Bryan Priestman

Bryan Priestman

Bryan Priestman

When I first arrived in Fredericton in the late 1950s, I was fascinated by the array of street names, particularly one named PRIESTMAN, situated on the South Side atop a hill, now serving as a bustling city artery. It was evident that most street names were drawn from royalty, political heavyweights, and historical figures, but I was curious about who PRIESTMAN was and why a street was named in his honor. I learned from a few inquiries that Dr. Bryan Priestman, a Physics Professor at the University of New Brunswick, tragically lost his life while attempting to rescue a young boy who had fallen into the St. John River on November 11, 1945. The eight-year-old boy, Ronald Dempsey, sadly also perished.

Bryan Priestman

Bryan Priestman
from a 1930s’ composite of the 17-member UNB faculty.
(Harvey Studios Collection, PANB, #P14/84)

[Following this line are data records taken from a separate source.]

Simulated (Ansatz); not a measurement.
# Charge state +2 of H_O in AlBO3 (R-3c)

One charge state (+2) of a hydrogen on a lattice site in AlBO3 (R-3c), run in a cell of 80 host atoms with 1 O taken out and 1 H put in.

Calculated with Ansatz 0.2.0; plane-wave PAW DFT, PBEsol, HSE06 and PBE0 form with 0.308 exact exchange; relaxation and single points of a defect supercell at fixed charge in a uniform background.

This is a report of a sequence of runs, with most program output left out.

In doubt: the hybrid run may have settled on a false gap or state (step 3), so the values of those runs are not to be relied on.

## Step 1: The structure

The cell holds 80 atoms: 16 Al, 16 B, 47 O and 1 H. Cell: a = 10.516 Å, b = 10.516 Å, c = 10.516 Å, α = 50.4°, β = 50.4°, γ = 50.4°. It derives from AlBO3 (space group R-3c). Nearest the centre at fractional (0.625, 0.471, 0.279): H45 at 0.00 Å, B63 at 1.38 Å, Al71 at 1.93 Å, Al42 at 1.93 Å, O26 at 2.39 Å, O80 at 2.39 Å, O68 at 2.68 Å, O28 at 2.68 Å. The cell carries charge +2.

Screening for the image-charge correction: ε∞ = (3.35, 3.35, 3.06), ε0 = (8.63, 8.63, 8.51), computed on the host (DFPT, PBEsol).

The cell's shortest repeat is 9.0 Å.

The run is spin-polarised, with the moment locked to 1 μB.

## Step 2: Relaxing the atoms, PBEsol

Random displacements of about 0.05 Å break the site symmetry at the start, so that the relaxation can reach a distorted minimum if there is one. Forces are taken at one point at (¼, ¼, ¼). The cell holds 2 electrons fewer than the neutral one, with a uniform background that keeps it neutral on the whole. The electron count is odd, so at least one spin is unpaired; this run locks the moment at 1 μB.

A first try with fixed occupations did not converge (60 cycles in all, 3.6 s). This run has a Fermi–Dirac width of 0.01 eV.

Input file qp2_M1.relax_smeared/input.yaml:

Yet, I sought more information. It wasn’t until 1970, a quarter-century after the incident, that I began to delve deeper into the details. I first turned to The Daily Gleaner, followed by the UNB campus, hoping to find individuals who knew Priestman. I was in luck; many of his acquaintances were alive and some still lived locally. By finding the police officers present at the drowning and interviewing former colleagues and students, I managed to reconstruct Priestman’s life story in North America.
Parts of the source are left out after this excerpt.